Thanks to Johnson, UNLV beyond reach in NCAA tourney

Milton Kent

February 27, 1991|By Milton Kent

It was supposed to be "The Ambush." Instead, it became "The Exclamation Point."

If there was any doubt left as to how good top-ranked Nevada-Las Vegas really is, roughly two weeks before the Runnin' Rebels' coronation begins in the NCAA tournament, it should have been erased Monday night in Las Cruces, N.M., as UNLV dismantled 11th-ranked New Mexico State 86-74.

"They're just an awesome team," New Mexico State coach Neil McCarthy said after the Rebels had smashed his team's 29-game home win streak. "They can beat you in so many ways."

And they used all of them to level New Mexico State and win their 26th in a row this season and their 37th consecutive game since the Aggies, oddly enough, beat them last year.

There were guards Anderson Hunt and Greg Anthony hitting three-pointers like crazy, and forward Stacey Augmon playing superb interior/perimeter defense. And oft-ignored center George Ackles looked like the western version of Cedric Lewis swatting shots away at will.
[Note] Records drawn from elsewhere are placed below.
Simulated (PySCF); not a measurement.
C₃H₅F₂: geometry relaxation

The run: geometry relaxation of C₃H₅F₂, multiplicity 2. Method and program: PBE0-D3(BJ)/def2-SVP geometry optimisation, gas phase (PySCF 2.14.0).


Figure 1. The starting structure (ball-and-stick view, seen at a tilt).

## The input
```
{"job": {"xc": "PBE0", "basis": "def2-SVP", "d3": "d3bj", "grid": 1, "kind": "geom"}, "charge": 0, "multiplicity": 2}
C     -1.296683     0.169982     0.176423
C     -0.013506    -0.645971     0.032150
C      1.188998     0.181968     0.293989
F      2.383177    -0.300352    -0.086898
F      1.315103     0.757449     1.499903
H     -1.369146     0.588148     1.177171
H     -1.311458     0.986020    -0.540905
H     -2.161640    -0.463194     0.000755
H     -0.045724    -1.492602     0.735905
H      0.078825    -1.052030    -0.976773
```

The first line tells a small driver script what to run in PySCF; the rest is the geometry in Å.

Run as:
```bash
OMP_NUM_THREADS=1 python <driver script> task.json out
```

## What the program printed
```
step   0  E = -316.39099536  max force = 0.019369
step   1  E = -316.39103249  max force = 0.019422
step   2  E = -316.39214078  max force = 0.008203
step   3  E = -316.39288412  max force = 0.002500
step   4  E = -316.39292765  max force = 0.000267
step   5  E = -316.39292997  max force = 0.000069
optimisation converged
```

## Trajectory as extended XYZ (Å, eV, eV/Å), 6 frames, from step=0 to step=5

But the wind that keeps the UNLV ship moving is forward Larry Johnson, who had 18 points by halftime, five baskets on dunks. If he isn't the national Player of the Year, there should be an investigation.

Here's how good UNLV is: In front of as hostile a crowd as it has faced all year, UNLV trailed only in the first two minutes of the game -- just the third time all year it has been behind in any game -- and never let New Mexico State get within eight.

About the only thing that can stop UNLV from garnering back-to-back titles is the NCAA, which, according to ESPN analyst Dick Vitale, has notified Anthony, who is paying his way through school in order to go into business for himself, that he must get out of his T-shirt firm.

In addition, the NCAA will decide this week whether Johnson, Ackles and two reserves will have to sit out games. While staying at a hotel on a recruiting visit, they racked up just over $100 in phone and room service charges and watched a movie.

Perhaps the movie in question was the NCAA Enforcement Division training film: "How to Look Petty Without Even Trying."

But this too shall pass, for the Rebels are going all the way.

* THE NUMBERS DON'T LIE: We promised you a further look at the shooting efficiency percentage a couple of weeks ago, and we hate to break a promise.

For those with short memories, this stat, dreamed up by North Carolina State sports information director Mark Bockelman, purports to measure the value of the three-point shot by determining at what percentage a player would need to shoot to score the same number of points without the trifecta.

The math for the SEP is simple: Take a player's total points and subtract the made foul shots. Then divide that number by two, and the resulting number by the number of attempted field goals. The result is the SEP.

As an example, Maryland's Matt Roe, who has scored 457 points, is shooting 41 percent from the floor. But if there were no three-point line, he would need to shoot 46.9 percent to score the same amount of points, given the number of attempts.

It's no surprise that the Wolfpack, who lead the Atlantic Coast Conference in three-pointers, would have three players who show dramatic jumps from their regular shooting percentage and their SEP.

Here's a list of selected ACC players and their SEPs with their actual percentage in parentheses:

Tom Gugliotta, N.C. State, 61.2 (51.1)

Jon Barry, Georgia Tech, 55.1 (45.5)

Rick Fox, North Carolina, 53.4 (45.4)

Rodney Monroe, N.C. State, 53.4 (45.2)

Chris Corchiani, N.C. State, 53.3 (46.5)

* JUST A LITTLE CONTEXT: Rodney Monroe deserves all the credit imaginable for breaking David Thompson's scoring mark of 2,309 points at North Carolina State. Monroe is a class individual and should dazzle the NBA with his scoring ability next year.

But let's remember that Monroe piled up his points with three advantages that Thompson didn't have. First, Monroe was allowed to play as a freshman, while Thompson could not. There was no three-point line when Thompson played and the dunk was prohibited for most of his career.

Finally, consider this: In Thompson's senior year, he scored 838 points in 28 games. The ACC record for points scored in one season is Dennis Scott's 970, notched last year in Georgia Tech's 35-game drive to the Final Four, and Scott holds the record of 137 successful three-pointers in one season, also achieved last year.

Assuming that Thompson could have hit just half the number of threes that Scott made, he would have scored 1,044 points.

In one season.


* THE PICK IS . . . : Hoping to tap on a familiar well before it goes dry, Fearless Prognosticator, whose 1-1 mark last week brings the seasonal record to 3-4, says 15th-ranked Nebraska will notch a big road win tonight over 12th-ranked Oklahoma State.